By the end of first year, everyone will know of a person who forgot to pay their fees on time and, consequently, was taken off-books. Similarly, stories about the students who attempt to make a straightforward course transfer and are then left in limbo for five weeks become commonplace. Anyone who has had the misfortune of dealing with Academic Registry will testify to the fact that a high degree of mental resilience is necessary in order to overcome the complexities associated with resolving minor administrative problems.
Unlike other Irish universities, where organisational issues are dealt with efficiency and without fuss, the bureaucracy of Trinity ensures that molehills are made into insurmountable mountains. Students are thus left at the mercy of a system which comes with no guidebook or warning sign, yet simultaneously expects those who avail of it to act self-sufficiently and with an independence of mind that is completely alien to school-leavers.
The Trinity Education Project (TEP), officially launched in September 2018, represents an attempt to redefine education in the context of a rapidly changing twenty-first century. A quick glance at the website sums up TEP’s aims, with buzz phrases such as “curriculum principles”, “graduate attributes”, and “programme architecture” apparently offering an adequate explanation as to how and why the project will transform the Trinity educational experience.
“The synthesising of knowledge…has been ousted in favour of a method that prioritises convenience over consolidation.”
Prior to its implementation, both students and staff cited concerns about TEP’s feasibility. The prospect of Christmas exams in particular was pinpointed as a potential stressor. College sought to alleviate fears by emphasising that the abolition of a 400-year old examination system, whereby a single set of exams in May was preceded by three weeks of study in April, would result in greater continuous assessment across disciplines and consequently ensure a more holistic programme of learning.
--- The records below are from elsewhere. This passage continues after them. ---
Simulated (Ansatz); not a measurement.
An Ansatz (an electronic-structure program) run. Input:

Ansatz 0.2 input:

A vigorous proponent of TEP the Vice Provost, Professor Chris Morash, lambasted the end-of-year exam system as one that “doesn’t help learning” due to its failure to provide students with feedback on “what they did right or wrong”. Based on the rationale of easing pressure around exam time, Trinity thus broke with tradition in 2018 and, in an arguably radical move for a university whose reputation revolves so much around the past, completely restructured the academic year. No longer the odd one out in the third level landscape, College henceforth assimilated into a system followed by the majority of Irish universities – a twelve week semester, concluding in a Revision Week and followed by a single Assessment Week.
On paper, TEP initially appeared workable. Six weeks of lectures, a Reading Week, another six weeks of lectures, a Revision Week, an Assessment Week, thereafter, the Christmas or summer break – lengthened by the new system – and an academic year that happily concludes in April. However, Trinity is a university that seeks to balance a precariously prestigious reputation with the fact that its only administrative absolute is uncertainty. In the wake of College’s first set of Christmas exams, students and staff should have no doubt over how Trinity fared: abysmally. The implementation of TEP has proved predictably disorientating for students, with the sense of anger and exhaustion emanating from the RDS throughout Assessment Week acting as testament to its inherent failure.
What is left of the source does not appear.